NCB is a not-for-profit marine surveying organization charged with assisting the U.S. Coast Guard in carrying out the provisions of the International Convention for the Safety of Life at Sea.  NCB is a continuation and amplification on a broader base of inspection services formerly performed by the Board of Underwriters of New York and the Board of Marine Underwriters of San Francisco and now operates on a nationwide basis.  For more information on NCB, visit their website by clicking here.

While the initial program is starting in the U.S., it is expected that the program will eventually expand to other regions and that other carriers will likely follow suit.

 

Why is Maersk Conducting Random Container Inspections?

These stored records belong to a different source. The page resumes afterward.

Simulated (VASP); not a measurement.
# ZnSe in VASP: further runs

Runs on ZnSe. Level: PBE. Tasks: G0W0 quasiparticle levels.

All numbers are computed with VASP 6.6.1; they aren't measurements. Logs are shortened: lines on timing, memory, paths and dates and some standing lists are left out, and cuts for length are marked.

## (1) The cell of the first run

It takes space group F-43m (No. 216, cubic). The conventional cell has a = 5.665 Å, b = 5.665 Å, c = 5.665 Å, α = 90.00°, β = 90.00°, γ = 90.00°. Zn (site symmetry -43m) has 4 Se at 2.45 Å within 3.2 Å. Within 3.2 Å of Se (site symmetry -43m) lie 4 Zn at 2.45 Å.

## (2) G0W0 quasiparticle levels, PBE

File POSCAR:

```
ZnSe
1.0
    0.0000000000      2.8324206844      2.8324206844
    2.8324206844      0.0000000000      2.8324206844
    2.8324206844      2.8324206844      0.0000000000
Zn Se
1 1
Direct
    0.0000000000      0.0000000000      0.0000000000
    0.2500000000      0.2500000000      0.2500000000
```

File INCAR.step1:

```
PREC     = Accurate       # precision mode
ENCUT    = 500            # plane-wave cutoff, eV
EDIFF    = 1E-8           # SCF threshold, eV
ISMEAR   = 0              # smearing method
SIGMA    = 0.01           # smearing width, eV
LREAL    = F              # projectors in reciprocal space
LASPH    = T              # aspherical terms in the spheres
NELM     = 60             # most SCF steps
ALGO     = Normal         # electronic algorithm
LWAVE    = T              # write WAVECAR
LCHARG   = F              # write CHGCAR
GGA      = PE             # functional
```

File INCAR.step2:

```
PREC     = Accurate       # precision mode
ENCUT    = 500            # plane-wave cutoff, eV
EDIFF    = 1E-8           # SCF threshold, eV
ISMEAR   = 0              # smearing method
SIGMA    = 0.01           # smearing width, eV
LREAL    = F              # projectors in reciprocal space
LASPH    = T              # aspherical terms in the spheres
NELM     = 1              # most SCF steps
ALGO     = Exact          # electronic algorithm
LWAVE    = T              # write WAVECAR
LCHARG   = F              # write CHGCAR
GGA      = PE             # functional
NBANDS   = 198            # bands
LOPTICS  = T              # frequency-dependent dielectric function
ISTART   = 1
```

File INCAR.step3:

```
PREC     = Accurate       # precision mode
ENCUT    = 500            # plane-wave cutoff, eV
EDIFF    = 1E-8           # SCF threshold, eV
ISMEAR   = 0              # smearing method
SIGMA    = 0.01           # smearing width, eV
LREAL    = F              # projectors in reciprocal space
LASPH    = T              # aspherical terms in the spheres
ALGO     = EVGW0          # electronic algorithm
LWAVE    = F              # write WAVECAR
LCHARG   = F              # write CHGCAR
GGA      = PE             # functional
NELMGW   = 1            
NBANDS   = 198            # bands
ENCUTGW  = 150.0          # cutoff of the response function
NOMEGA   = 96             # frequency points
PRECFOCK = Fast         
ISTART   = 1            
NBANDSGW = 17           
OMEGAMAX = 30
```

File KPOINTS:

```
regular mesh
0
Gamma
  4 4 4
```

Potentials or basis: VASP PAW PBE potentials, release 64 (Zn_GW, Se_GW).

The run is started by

The program is largely viewed as a response to the recent spate of fires breaking out on cargo vessels.  By performing these container inspections, Maersk hopes to remove some of the risk from mis-declared or incorrectly packed containers for all parties involved in handling and transporting cargo.  A misidentified or improperly packed shipping container not only puts the container at risk, but also puts the lives and cargo of others at risk.

The fires onboard the Hapag-Lloyd’s Yantian Express on January 3 off the coast of Nova Scotia and the Maersk Honam last March highlight what has become frightening common trend in the industry.  While the cause of the fire on the Yantian Express is not yet known, Hapag-Lloyd said it began in a single container and spread to additional containers.  Heavy weather rendered the crews’ firefighting efforts useless and forced them to abandon ship.  The major fire on the Maersk Honam killed 5 of the 27 crew members on its maiden voyage in the Arabian Sea.  The suspected cause of the fire was mis-declared cargo.

Global Shipping Insurer TT Club reported last year that “Sources suggest that container fires may occur on a weekly basis, and statistics indicate there is a major container cargo fire at sea roughly every 60 days.”  Not only is this a major problem for the international shipping industry in general, it is also serves as a reminder to Shippers of the importance of cargo insurance.

Mis-declared shipping container contents is not the only risk the shipping industry faces.  Peregrin Storrs-Fox, Risk Management Director at TT Club, noted that as much as 66% of cargo damage incidents can be attributed to poor practices in the overall packing process, including load distribution and cargo securing.  “The overall economic cost to the industry is estimated to amount to billions of dollars each year.  Furthermore, the human cost is substantial, with deaths and injuries regularly reported,” he said.

 

What Can Shippers do to Prepare for the Upcoming Inspections?

  • Ensure containers are properly packed. Follow the International Maritime Organization’s Code of Practice for Packing of Cargo Transport Units (CTU Code) to ensure the safe transport of your cargo.
  • Ensure container contents are properly declared. Check to make sure packing lists match with customs clearance paperwork.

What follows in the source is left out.